To begin, I would like to make clear that no one needs to defend their reasoning for getting tattooed, I would just like to share my story. I was raised in a Christian home and church where people viewed tattoos as somewhat taboo. Both of my parents had tattoos from when they were younger but didn’t encourage me to add ink to my body. When I told others I thought of getting a tattoo they asked: “What will happen to your tattoos when you get old?”
My mom always said if I wanted a tattoo I would have to be 18 with at least two years of knowing with certainty exactly what I wanted (including size and placement). She did not want me to make the same beautiful mistakes she had when she was younger. I waited, maybe because I was scared of the commitment, maybe because it did not have enough meaning to me just yet.

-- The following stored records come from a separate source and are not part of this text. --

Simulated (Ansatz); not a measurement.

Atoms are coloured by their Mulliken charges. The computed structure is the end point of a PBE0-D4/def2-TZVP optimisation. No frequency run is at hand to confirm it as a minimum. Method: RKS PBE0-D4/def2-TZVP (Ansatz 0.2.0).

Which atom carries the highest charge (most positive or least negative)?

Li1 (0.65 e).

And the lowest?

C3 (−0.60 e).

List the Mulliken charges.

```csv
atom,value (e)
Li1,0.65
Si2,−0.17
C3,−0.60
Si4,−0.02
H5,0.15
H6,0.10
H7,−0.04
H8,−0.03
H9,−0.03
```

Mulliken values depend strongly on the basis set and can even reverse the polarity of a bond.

Once I got to college, I realized that more people my age had tattoos than I expected. This made me wonder if I was purely a follower of the latest trend. Being a Worship Arts major I also worried that getting a tattoo would be detrimental to my chances for a career after my schooling was over.
Why would a Bible-believing Christian woman want to get tattooed? Some friends and family thought a tattoo was unladylike, implying that ink would diminish my physical beauty; others asked why I would get tattooed when God made me how He wanted me to be. I kept these thoughts in the back of my head…
After my second year of singing in school, I had an important Vocal Jury which if not passed would mean I would either have to stay longer or change majors. I sang my five memorized pieces in front of a small panel of judges in the empty auditorium. They clapped, I bowed and then exited to await their decision. I was welcomed back into the room where they congratulated me for my performance but told me I might have vocal nodules. I know what you’re thinking: “Isn’t that what the one girl in Pitch Perfect had?”
Well, yes and while it may have been funny in the hit comedy, it was much more serious in my life. If I truly had vocal nodules I would have to give up all that I had been striving towards. You see, at some point along the way I thought I could plan my life for myself, instead of trusting God. This negative news brought me to a place of fear and humility. I knew I would have to trust God with not only my health but my career path as well. That summer, I went to the doctor. She scoped my throat and found that my vocal cords were healthy. It was the most intense relief I had felt in a long time.
My thoughts wandered back to my tattoo idea. God had brought me closer to Him through this trial (like so many trials before) and I knew that He gave me the gift of music for a reason. I had wanted a treble clef at the top of my back for a good amount of time - 4 years to be exact. I asked my mom to go with me. On the way to the shop she asked what type of wedding dress I would get, since I was getting tattooed. I replied “A dress that showed it off.” Her response was “Oh good, just testing you.” She knew how much this artwork meant to me.
Some might say that tattoos are ugly, defying God’s creation. I see mine as a way to share a part of my testimony as a follower of Christ. It is a testimony of God’s care for me, even when I am too small-minded to see it. I knew getting a tattoo would hurt, I knew it was permanent, but I also knew that it would be a reminder of God’s intimate work in my life.